Death Valley usually only gets around 2 inches of rain per year, but it got just shy of 5 inches over the last six months, almost entirely because of Hilary and the recent atmospheric river event, the park said Thursday.

Around 2.2 inches of rain fell in a single day during Hilary, which hit California as a rare tropical storm. The floods damaged roads and other infrastructure.

But it also left the lake, which at one point was 7 miles long, 4 miles wide and 2 feet deep, the National Park Service said.

Death Valley got 1.66 inches of rain earlier this week, the National Weather Service said early Wednesday in a 72-hour precipitation report.

A temporary lake at Badwater Basin is rare, according to the park service. The basin is itself a former inland lake, called Lake Manly, which has long since dried up. It existed in two past periods, and most recently dried around 10,000 years ago, according to the park.

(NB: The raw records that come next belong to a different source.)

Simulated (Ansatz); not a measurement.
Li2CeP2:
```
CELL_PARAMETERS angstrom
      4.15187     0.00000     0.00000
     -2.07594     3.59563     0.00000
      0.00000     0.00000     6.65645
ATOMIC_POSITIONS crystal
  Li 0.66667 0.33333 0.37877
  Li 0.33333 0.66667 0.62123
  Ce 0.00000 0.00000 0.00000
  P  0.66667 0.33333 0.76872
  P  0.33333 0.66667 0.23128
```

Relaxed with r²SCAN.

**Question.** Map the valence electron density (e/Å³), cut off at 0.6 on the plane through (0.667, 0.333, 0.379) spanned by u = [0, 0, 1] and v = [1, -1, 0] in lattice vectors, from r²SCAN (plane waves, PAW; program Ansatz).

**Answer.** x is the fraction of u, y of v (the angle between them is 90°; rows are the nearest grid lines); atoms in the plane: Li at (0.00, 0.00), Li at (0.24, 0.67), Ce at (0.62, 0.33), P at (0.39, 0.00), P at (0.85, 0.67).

While Death Valley is known as the location of the hottest temperature ever recorded on Earth, and scorching temperatures during summer even when there’s not a record, highs this week have been around the 50s to 60s. Average highs at Furnace Creek start to reach 90 degrees usually in April, according to the park.

The record for the hottest temperature ever recorded on the planet was at Furnace Creek in Death Valley on July 10, 1913, according to the World Meteorological Organization, at 134 degrees.